Wednesday, December 05, 2012

Film Review: Anna Karenina, Joe Wright 2012




Joe Wright is nothing if not an extremely visionary director of magnificent literary adaptations (Atonement, Pride and Prejudice), Tom Stoppard is a brilliant wordsmith who understands the complexities of the theatrical involvement of the audience in mediums live and recorded; pulling them slowly into the characters, the action and in the words that spring them to life.

This duo has created something wholly unique, sumptuous, sensual and riveting in their new interpretation of Anna Karenina.  Like most, I read the epic novel and waded through the map of intertwining story lines; remembering vividly some scenes while completing losing others ---the resonance and the spirit of morality, of double-standards, of the inception of honour and the inkling of redemption, staying tautly with me.

Anna is married to the stoic and upstanding government minister Karenin.  Her circle includes the young and vibrant Princess Kitty, her brother Stiva and his put-upon wife and a mélange of frothily-dressed gossips and society climbers who seem to look far beyond their own shortcomings to openly mark the errs of others.
At the beginning, the good wife Anna is seen retreating to her brother’s house in Moscow to convince his wife to forgive his recent infidelity. Little does Anna know, that this is a foreshadow of the most dramatically ironic kind.

At a train station, Anna encounters Vronsky and it is lust and passion at first sight.  I will never look at their affair with the term love on my lips. What they share and experience and what develops against the sensuous spectacle of the societal stage in Moscow and St. Petersburg, with watchful eyes ever pealed to its ultimate impropriety and unveiling, is nothing more than selfish passion borne of the idea that “it is only when things are forbidden that they become truly fascinating” (L M Montgomery, “The Blue Castle”).

At first, Anna’s husband warns of the appearance of her indiscretion believing that she is above reproach; but is nonetheless careless.  Appearance and spectacle is a major motif in this multi-layered cake of frills and garlands and staged sparkles.  At a steeplechase event, Karenin learns the truth when Vronsky is thrown from his horse and Anna yells an anguished cry over his accident.   Anna, then, confesses everything to her husband: including the fact that she is pregnant with her lover’s child.

At this, we experience a turning point within Karenin: at first we find him understandably cold, deep-seated hate saturating his core despite his protest that he has never been a cruel man.  Then, upon a sojourn in Moscow with Stiva and Anna’s relations, he learns of Anna’s post-partum illness and rushes back. It is here that the cold and put-upon man is transformed into an emblem of reconciliation and grace.  Over the fevered form of Anna, Karenin shakes hands with Vronsky, consoles him and even admits that if Anna ever asks for Vronsky in her illness, he will send for him straightaway.

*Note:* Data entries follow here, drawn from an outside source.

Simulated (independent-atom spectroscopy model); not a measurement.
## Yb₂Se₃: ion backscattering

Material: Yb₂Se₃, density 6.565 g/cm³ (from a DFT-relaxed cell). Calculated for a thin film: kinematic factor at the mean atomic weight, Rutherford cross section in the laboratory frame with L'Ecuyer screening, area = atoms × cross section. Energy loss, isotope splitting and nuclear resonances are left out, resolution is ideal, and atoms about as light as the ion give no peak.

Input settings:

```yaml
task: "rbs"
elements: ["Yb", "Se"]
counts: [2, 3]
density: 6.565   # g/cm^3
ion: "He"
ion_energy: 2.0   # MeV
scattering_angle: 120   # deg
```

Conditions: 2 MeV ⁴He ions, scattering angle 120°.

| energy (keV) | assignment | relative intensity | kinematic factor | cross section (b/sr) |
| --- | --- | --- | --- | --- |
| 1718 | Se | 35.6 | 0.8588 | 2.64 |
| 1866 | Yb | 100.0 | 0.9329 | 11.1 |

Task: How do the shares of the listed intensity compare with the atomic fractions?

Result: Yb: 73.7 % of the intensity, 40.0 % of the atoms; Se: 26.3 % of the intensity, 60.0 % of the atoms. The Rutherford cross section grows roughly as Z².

Karenin also offers Anna’s illigetimate child the protection of his name and Anna a continued place in Russian society; for if she were to be divorced by him, as the guilty party, her entire ruination would come clearly to pass.

I will break, here, from the story of Anna and Karenin and Vronsky to touch briefly upon the parallel relationship of Konstantin Levin,  who harbours a passionate love for Anna’s sister-in-law’s younger sister, Princess Kitty: one almost as deep as his political believes in the obliteration of serfdom and his abiding love for the countrylife and his land.  Levin is the thinker and dreamer of the tale, as well as its moral compass. Many believe that Levin is the character deeply infused with Tolstoy’s own convictions and it is Levin who brings a dram of goodness to a drought of moral depravity.   Refused initially by Kitty who is deeply in love with Vronsky, the melancholy and philosophical Levin roams back to his country home and to the harsh work of the land, determined to marry a peasant woman and forsake the life, dust and iniquity of the city.  A chance viewing of Kitty----her carriage window open---her hair ribbons flowing on the wind, halts him and he once more takes up his suit.

It is a very interesting and pure take on love to contrast the conflicting and empty passion experienced by Anna and Vronsky.  At a dinner party at Stiva’s while the guests talk of infidelity, Levin, knowing only part of the entire puzzle invading the lives of the people around him, speaks out against infidelity and stays true to his belief in the power of pure love. It is here that we see Kitty’s face transformed and, later, in a deeply-stylized scene with an array of children’s toy blocks, they are able to silently forge their commitment to each other. 



Levin’s story brings grace and humility to the opulent world destroyed by the likes of misguided and selfish Anna and her lover.  Levin brings his new bride Kitty home, perturbed that his alcoholic brother and his mistress will upset her delicate sensibilities and offend her careful breeding. Kitty transforms into a beacon of grace as she washes the withered form of her new brother in law and helps his fallen wife bring him comfort as he lay ill. 

There’s a lot of God in Tolstoy, I told my friends last night, and it is in small, fleeting scenes like these that the dark clouds pervading the story are momentarily sliced with redemptive light.

Viewers of the film should know that Wright imagines the world of the novel as splayed out on a theatrical stage.  This might take a while to sink into: as he makes use of the wings and rafters, of floors devoid of red-velvet chairs and we are invited intimately into a world with a staged flair.  You will get used to it and the world outside will disappear.

This is a BEAUTIFUL movie. Its setting and design and costume and screenplay are all sumptuous.  Its ravaged characters with their deep sin and slipping honour are pitiable; but with Karenin and Levin we are given the true core of Tolstoy’s philosophy: the pursuit of goodness and redemption is a journey worth taking. Love is pure, too, and worth fighting for.  The “love story” of this piece does not exist between the extramarital passion of two physically attracted specimens. Instead it is displayed in the supporting characters and how they add slivers of hope to a depraved society. 




5 comments:

Rissi said...

So glad you liked this one, Rachel! :)

Ruth said...

Beautifully, beautifully said Rachel!! I couldn't agree with you more!

Charity said...
This comment has been removed by the author.
Kailana said...

I am hoping by the time I get around to watching this I will be reading again and will finally read the book...

Charity said...

Saw it this afternoon. Enjoyed it very much -- and it was GORGEOUS. I'm a bit sorry, though, that they cut so much of Kitty/Levin's story out, because that undermines the entire point Tolstoy was trying to make about lust vs. love. There's almost no religion left in it, which disappointed me -- but maybe to a pair of fresh eyes, it's there? I've seen a half dozen adaptations and read the book, so that made whatever was missing even more apparent to me.